I have recently received a number of requests for opportunity and/or calls for advice on “how can one get into the finance industry”. This is the table topic for discussion at the upcoming CFA networking event on 23 Jul (Thu), details in the mailer from CFA Singapore, so mark down the details in your diary if this topic is of interest to you.
For those of you who know me well enough, you will know that my favourite slogan is “Continue Learning and Keep on Networking”, and I think this slogan is applicable for anyone in the finance industry, whether one is a fairly junior person like me, has significant experience of 5-10yrs, or even senior fund managers having more than 10 years of investment experience.

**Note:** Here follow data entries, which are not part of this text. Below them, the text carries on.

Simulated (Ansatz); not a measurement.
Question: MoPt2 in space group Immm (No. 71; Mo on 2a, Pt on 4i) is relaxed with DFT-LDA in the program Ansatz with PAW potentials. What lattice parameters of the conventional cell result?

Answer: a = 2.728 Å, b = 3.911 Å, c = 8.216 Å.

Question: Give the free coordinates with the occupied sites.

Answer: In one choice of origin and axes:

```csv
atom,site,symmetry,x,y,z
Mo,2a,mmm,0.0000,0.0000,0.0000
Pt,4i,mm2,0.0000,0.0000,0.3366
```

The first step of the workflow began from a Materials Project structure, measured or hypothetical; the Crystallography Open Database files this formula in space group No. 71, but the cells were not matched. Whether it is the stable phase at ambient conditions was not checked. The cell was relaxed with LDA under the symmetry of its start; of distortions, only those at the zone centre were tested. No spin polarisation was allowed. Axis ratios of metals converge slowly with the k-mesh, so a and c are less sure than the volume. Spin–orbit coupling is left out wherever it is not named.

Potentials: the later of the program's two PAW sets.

I have shared much on networking in my previous mailers, so today’s mailer will be largely centred on the aspect of learning or competency building. I understand most, if not all, of us have finished the CFA Program or are in the midst of doing the CFA Program. Learning doesn’t necessarily mean getting more and more certifications/ degrees, e.g. FRM, CAIA, ACCA, MBA, MFE—the list is endless. Learning is NOT a paper chase; it can be self-learning a new investment strategy/ perspective or simply deepening our understanding of a country/ sector/ industry. For those of you who are not yet in the industry and trying to find a suitable opportunity, learning also means broadening your market knowledge and getting yourself prepared for the obvious questions that are usually asked at interviews.
If you are preparing yourself for some quant related position, be sure you know how to solve, in a minute or two, simple statistics questions like this one: In a dice game, the payoff to a player is the number of points he rolls (i.e. he gets paid $1 if he rolls ‘1’, $2 if he rolls ‘2’, ….., $6 if he rolls ‘6’). Assuming this is a fair dice, how much should the player pay to play the game for this to be a fair game (i.e. he does not make any money in the long run)?
[I was asked this question when I was being interviewed for my current position three years ago.]
If you are preparing for some equity research position, be sure you know how to walk thru the equity valuation process (top-down/ bottom-up); what are the key drivers of a company’s earnings; how do you derive the fair value of your favourite stock say Singapore Airlines or NAV of Capitaland? If you don’t, then need to start thinking about it and also if you wish to invest some money to develop this kind of competency to better prepare yourself. I can help recommend some specialized training by an experienced instructor to build this kind of competency if one is keen.
Then, some people may say “Why don’t I wait till I find a suitable opportunity and then get my future employer to pay for whatever relevant training?” I know many of you may already be laughing at such remarks, but this is exactly what I am hearing from some of my students recently. In fact, I used to think this way many years ago and aspire to switch to a position requiring the body of knowledge from CFA Program, before I start investing in CFA training myself. I later realize that it’s really a chicken and egg situation: when an employer receives tons of resumes from job seekers, would he/she rather pick someone with relevant training and experience, or someone without any relevant training (and waiting to be trained)? The answer is pretty obvious. I eventually decided to proceed with investing in CFA training myself, and was fortunate to switch into the finance industry after passing CFA Level 2 exam.
In a nutshell, continue learning and Keep on Networking….and see you around at CFA luncheon talks and networking events. Have a good weekend.